Section 336 states that the business forming a limited company UK that belongs to public sector, should arrange general meetings annually. However, the rule does not apply on private companies. Directors (Section 302), Members (Section 303-305) and Auditors (Section 306) are allowed to call meetings other than general meetings.

Court’s Rights to arrange a Meeting after business formation UK


Court has certain rights to call upon a meeting once a business formation UK is done. Section 306 mentions that court has the authority to arrange a meeting of the members. The meeting’s terms may also be established by the court. The court can exercise this power during a deadlock amongst the shareholders that are competitors to one another. The power can be used for enabling general meeting to be arranged for a particular reason. The power can also be used to restrict some members from attending the meeting. The court can allow certain members to elect a new director to end the deadlock.  The essentiality of a meeting is determined by the construction of articles or agreements of shareholders. 

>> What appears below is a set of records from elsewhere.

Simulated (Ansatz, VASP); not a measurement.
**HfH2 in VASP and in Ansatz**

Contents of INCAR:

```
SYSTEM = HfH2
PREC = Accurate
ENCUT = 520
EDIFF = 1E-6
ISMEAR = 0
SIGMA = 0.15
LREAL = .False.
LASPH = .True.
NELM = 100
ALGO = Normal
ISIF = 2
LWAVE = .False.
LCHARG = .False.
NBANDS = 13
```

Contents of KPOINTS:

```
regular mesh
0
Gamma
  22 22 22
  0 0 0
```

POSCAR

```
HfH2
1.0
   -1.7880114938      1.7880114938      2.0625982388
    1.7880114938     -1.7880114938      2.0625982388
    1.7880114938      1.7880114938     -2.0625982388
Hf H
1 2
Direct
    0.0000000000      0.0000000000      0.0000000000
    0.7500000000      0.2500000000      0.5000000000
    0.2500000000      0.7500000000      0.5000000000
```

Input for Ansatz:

Scenarios for Non usage of Court’s powers:


Court will not exercise its authorities in Section 306 in certain situations. If a deadlock situation has been deliberately created by adopting quorum when a dis-harmony between members takes place, the court will not use Section 306.  An example is the case of Union Music. Court will not use its right of breaking deadlocks if shareholders enjoy voting rights equally or any single shareholder has special rights due to its class or in case of entrenched rights.


Scenarios for Usage of Court’s power


The court may use its authorities mentioned in Section 306 where shareholders do not have equal shares. Majority shareholders will be permitted to call a meeting. Factors determining the use of power are the following:


The capability of the company to run its affairs


Majority shareholder’s right to use its voting power


Distribution of Profits and Disguised Distributions 


Corporate gifts and disguised distributions can be controlled by three ways which includes agency rules (authority to act on company’s behalf), specific statutory regulations and director’s duties.


Section 238 describes the transactions which are undervalued. By transaction at undervalue, it means that either company gains no consideration/benefit or gets consideration which is very less than that of which is provided by company as result of transaction. Section 238 applies when company goes into liquidation (closes voluntarily) and those transactions which were undervalued and performed before the company goes insolvent can be avoided by employing Section 238. The transaction is valid if company performs it in good faith or for the benefit of company and also there were chances that the company will be benefited by the transaction at the time when it performed. At the time when transaction is made it is not necessary for director to consider insolvency means it is a breach if Section 239 is met.


Section 239 deals with preferences which also applies when company is in liquidation state. It allows creditor to avoid transactions which allows him to be in a better position than he would have been in case of transaction given company is insolvent. Action which can be reviewed are those which are performed six months before company becomes insolvent and those which are performed before 2 years in case transaction is performed with connected party. When transaction was made by company based on influence of desire to prefer than relief can be provided assuming transaction was with connected person. If the desire to prefer was considered by those who made decision than it is valid and also there is no breach if directors made a move to make a transaction because they were desirous of continuing business.


The Sections 238 and 239 are only applicable if company is unable to pay its debts at transaction time or due to transaction and in case transaction is with a connected person than it is assumed that company is unable to pay. The remedies regarding insolvency are stated next:


Under Sections 238 and 239 order can be made by a court which it thinks is correct. According to Section 241, reinvesting of property in company and company’s security over assets can be released. Third parties can be affected by remedies.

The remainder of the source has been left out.